It is a movie classic -- someone gets hysterical, so the hero slaps them across the face and tells them to get a grip on themselves. In the movies, this tactic works. Unfortunately, real life is not like that. This is a lesson for Israel.
There is a scene in the movie "The Producers," where Leo Bloom goes into hysterics and Max Bialystock tries to help him pull himself together by throwing a glass of water in his face. When that doesn’t work he slaps him in the standard, Hollywood approved manner. This only makes matters worse, and Leo wails “I am in pain, I am wet, and I am still hysterical!”
I was reminded of this scene by the current crisis in Gaza. After four decades of Israeli captivity the Palestinians are angry and perhaps a bit hysterical. So how does Israel chose to calm them? By bombing them and driving tanks through their neighborhoods.
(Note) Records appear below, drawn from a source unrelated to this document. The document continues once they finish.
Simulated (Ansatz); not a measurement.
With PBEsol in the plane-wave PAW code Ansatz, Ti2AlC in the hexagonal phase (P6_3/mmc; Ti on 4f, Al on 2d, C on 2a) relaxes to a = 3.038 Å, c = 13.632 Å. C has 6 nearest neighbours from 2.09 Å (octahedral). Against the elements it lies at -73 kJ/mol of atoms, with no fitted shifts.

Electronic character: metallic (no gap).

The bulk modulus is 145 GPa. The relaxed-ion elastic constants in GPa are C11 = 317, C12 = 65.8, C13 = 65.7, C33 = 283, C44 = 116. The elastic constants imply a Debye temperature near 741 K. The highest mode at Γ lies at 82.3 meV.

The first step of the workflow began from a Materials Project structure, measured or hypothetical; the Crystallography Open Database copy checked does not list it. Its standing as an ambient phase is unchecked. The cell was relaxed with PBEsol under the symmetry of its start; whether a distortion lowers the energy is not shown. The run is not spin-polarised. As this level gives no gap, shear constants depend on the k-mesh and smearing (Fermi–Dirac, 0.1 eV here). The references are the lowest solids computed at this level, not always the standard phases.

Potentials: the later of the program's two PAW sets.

This is not the first time that Israel has tried such tactics; in fact they have been trying this sort of thing since the founding of Israel over half a century ago. So far the tactic has never worked even once and yet the Israelis keep hoping that this time will be different. Doing the same thing over and over again and hoping for a different result is usually considered a sign of madness.
The way to deal with angry or hysterical people is not to challenge them, push them or try to hurt them in the hopes that they will “snap out if it.” That only makes them angrier and more hysterical. The thing you must do is to stay calm yourself, do not challenge or push the other party and give them a chance to vent and calm down on their own. Listen to everything they say and look for common ground from which you can start to build an agreement.
Above all, one must be proportional. If a child throws a rock through your window you, as an adult, do not have the option of picking up a gun and killing that child. Israelis often cite the fact that in recent years terrorists based in Gaza have fired over six thousand rockets into Israel. However they get very impatient, and perhaps a bit defensive, when you ask them exactly how many causalities those rockets have caused in all that time and how many they have caused in this last year. The answers are nine and zero.
That being the case it is very difficult for them to make the case that killing almost a thousand people, at least half of whom are civilians, many of those being children, is a “proportional” response to the rockets.
Even that would not be a problem, however, if they could at least had something tangible to show for all that blood and misery. But they don’t. This operation will end like all the ones before it, in failure. When the smoke clears and the dead are buried the Israelis will find, much to their surprise, that the Palestinians have not suddenly developed a positive attitude towards Israel, nor are they willing to negotiate.
They will no doubt put this down to some character flaw in the “Arab psyche,” but if they were honest with themselves they would admit that under similar circumstances they would refuse to negotiate either.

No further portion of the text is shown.